Cops Think Killer of Junkyard ‘Jane Doe’ Wants to Confess
Photo Illustration by The Daily Beast/Getty/Handout
For decades, a woman found slain with ligature and binding marks was known only as Mount Vernon Jane Doe. She’s finally been identified—but the hunt for her killer continues.
Shortly before noon on Valentine’s Day, 1988, police in Mount Vernon, New York, responded to a macabre scene near a junkyard at 22 Carlton Avenue. On the sidewalk, the body of a dead naked woman in her late teens was laid on top of a set of used garage door springs. The victim, a sandy haired blonde about 5 foot 3 inches tall and weighing between 100 to 120 pounds, was posed with her legs crossed at the ankles.

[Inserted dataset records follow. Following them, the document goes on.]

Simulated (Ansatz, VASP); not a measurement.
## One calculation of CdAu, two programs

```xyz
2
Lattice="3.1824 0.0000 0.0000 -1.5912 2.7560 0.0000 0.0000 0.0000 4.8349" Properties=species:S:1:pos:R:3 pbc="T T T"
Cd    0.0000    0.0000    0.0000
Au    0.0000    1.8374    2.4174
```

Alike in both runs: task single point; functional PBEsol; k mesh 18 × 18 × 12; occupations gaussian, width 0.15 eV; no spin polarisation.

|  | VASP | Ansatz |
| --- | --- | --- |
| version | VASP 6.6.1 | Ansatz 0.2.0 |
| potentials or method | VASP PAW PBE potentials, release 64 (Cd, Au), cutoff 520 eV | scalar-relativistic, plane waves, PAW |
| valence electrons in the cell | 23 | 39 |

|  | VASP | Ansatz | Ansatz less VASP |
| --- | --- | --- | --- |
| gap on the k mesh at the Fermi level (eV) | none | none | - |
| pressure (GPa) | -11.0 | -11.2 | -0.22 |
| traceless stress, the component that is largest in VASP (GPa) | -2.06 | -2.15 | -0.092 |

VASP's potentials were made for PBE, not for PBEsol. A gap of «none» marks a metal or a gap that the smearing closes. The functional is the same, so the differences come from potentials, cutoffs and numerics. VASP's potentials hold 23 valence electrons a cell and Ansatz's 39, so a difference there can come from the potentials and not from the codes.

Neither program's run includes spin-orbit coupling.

According to the autopsy, the young woman had bruises above her left eye, as well as ligature and binding marks on her wrists, ankles, and neck. She had been strangled to death about six to 12 hours before her body was discovered, and whoever killed her dumped her remains where she was found.
George Ossipo, a former Mount Vernon Police homicide detective who investigated the murder between 2004 and his retirement in 2010, told The Daily Beast that the victim’s killer neatly placed her head against an old washing machine and left her body in a spot where she would be discovered.